MLS: Real Salt Lake at Portland Timbers Jaime Valdez-USA TODAY Sports

Coming into the season, I thought the Timbers had a real chance to be a lot like the 2014 Seattle Sounders. Defensively a little suspect, the 2014 Sounders team was so electrifying in the attack that they won Supporters Shield and played — to the chagrin of everybody in Portland — some of the most entertaining soccer in MLS history.

Even with some trepidation about the Timbers’ backline this year, that’s what I thought the Timbers could be.

I was wrong. But only by a year.

This might be the most talented Timbers team that’s ever played in the City of Portland. With apologies to the MLS Cup-winning side, this Timbers team has a front-four that stacks up with any in MLS; a defensive-midfield pairing that surpasses any we’ve seen in the Rose City; and a backline with a good two-way left back, a captain centerback that led one of the best defenses in MLS 18 months ago; and a right back — yeah, that right back — that has shown he can be among the best one-v-one defenders in the league.

And, to be honest, even when you work your way down the bench, you’ll see there’s plenty of talent there, too. Dairon Asprilla 2.0 is a significant step better than version 1.0 that showed up in 2015. Roy Miller may be the best backup left centerback in the league. There are a lot of teams that wouldn’t mind having a central-defensive Swiss Army knife like Lawrence Olum. Zarek Valentin is a more than respectable backup right back. Darren Mattocks, for all his inconsistency, can do things that few backup forwards in MLS can. And that doesn’t even mention the promising stable of youth in Marco Farfan, Victor Arboleda, Jeremy Ebobisse, and Jack Barmby.

The Timbers are a profoundly talented team. Whether they’re the most talented in MLS is a matter of debate, but they’re certainly among them.

And yet, they’re a bad team. They’re not like the 2014 Sounders. Not even close.

Instead, the Timbers have much more in common with the 2015 Sounders. Packed with talent that got them off to a hot start, the Timbers are a team that through indiscipline and unprofessionalism shrinks in the face of adversity.

Adversity — the Timbers have had plenty of it this year. From a never-ending stream of injuries to repeated losses to international duty (like I said — talented), the Timbers haven’t had an easy hand dealt to them thus far this season.

But they’ve made the absolute least of that hand.

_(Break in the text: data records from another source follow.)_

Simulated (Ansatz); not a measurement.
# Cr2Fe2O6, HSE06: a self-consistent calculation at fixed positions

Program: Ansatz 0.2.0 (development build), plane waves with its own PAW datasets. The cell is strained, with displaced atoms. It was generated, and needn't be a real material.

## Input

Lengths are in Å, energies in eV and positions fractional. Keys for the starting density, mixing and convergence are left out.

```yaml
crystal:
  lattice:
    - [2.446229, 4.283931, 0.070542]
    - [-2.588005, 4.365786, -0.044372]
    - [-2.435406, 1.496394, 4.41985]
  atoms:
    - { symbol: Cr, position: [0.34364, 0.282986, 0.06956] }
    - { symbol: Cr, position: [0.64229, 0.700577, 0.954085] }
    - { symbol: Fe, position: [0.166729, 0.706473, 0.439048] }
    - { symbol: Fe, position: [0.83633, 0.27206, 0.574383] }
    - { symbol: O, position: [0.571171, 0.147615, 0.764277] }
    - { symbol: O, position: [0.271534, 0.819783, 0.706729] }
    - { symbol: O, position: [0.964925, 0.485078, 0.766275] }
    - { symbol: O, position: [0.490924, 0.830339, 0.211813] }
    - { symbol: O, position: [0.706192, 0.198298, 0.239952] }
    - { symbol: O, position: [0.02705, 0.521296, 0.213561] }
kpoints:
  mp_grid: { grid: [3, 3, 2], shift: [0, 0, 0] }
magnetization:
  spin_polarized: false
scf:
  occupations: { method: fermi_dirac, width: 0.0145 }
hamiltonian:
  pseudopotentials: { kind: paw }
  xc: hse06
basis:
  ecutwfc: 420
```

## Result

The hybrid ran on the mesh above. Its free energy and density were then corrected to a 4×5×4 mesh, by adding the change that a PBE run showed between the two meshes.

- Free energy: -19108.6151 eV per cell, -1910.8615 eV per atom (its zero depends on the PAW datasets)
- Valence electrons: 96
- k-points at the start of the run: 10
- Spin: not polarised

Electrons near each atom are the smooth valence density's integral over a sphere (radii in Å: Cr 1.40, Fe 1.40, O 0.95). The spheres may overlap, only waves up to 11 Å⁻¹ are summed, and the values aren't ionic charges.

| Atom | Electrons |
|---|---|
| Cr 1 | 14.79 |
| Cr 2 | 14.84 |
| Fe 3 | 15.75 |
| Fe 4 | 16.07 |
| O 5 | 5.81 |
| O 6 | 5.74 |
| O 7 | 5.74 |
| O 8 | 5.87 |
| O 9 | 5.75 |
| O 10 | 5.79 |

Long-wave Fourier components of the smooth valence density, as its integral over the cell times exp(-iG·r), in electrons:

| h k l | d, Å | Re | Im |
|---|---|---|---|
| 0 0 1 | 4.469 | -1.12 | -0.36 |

When they got a bad call against them in Montreal, Diego Chara responded by awkwardly striking Ignacio Piatti in the face. When Sebastian Blanco was frustrated in Minnesota, he kicked out at Abu Danladi. And on Wednesday when the Timbers were down two goals and a man against a Real Salt Lake team that looked plenty capable of both conceding goals and equalizing the numbers on the field, Fanendo Adi responded by letting Kyle Beckerman bait him into yet another act brainless violent conduct.

When they go low, the Timbers go lower. It’s embarrassing just to watch.

Really, the way the Timbers have conceded goals over the course of this long winless streak is a branch from that same tree. Statistically the Timbers are among the better teams in MLS at limiting opponents’ chances. And yet, they concede goals in ways that are well within their otherwise estimable capacity to stop. These are mistakes that, if they happened every so often, wouldn’t be troubling. But it’s been darn near every game recently, and sometimes multiples times per game. It’s not that the Timbers are unable to win these games, it’s just that they have time and time and time and time again lacked the focus and the will to do so.

It boils down, then, to professionalism.

Some will say this is on the coaching and technical staff. Others will say it’s on the players.

But in a season so littered with mental lapses and squandered results, I don’t really see the need to choose between those two groups. What we’ve seen from the Timbers this year is the kind of stuff that loses people jobs, players and coaches alike.

This isn’t something that you can just blame on [least-favorite player] or [group of perceived bad apples]. The Timbers have a locker room with many, many players who are eminently lovely people. Diego Valeri might be an actual saint. Darlington Nagbe and Diego Chara are in an epic battle for Father of the Year. Zarek Valentin is as affable and funny as anybody you’ll encounter. Jeff Attinella writes children’s books, for goodness sake. If this was simply a problem stemming from one or even a few players, that could be easily overridden by the strength of character that surrounds it.

And it’s not something that you simply can blame on a poor coach or general manager. Caleb Porter isn’t a poor coach by any stretch of the imagination; he’s organized and motivated successful, professional teams in the past. Gavin Wilkinson isn’t a poor general manager; he’s helped assemble talent-laden and professional rosters in the past, and, frankly, at least with respect to the former he’s done so this year, too.

What’s going on is a team-wide failure to hold themselves and eachother to a standard befitting this club and the fans that have raised it. And that’s turning what should be a special Timbers side into a downright bad team.

The Timbers have 13 games left in the 2017 season. They can finish it like the 2015 Sounders and suffer the same kind of blood-letting in the months that followed.

Or they can do something different; there’s no objective reason why the Timbers can’t still go on to a successful campaign.

But if that’s going to happen they’re going to have to become professional.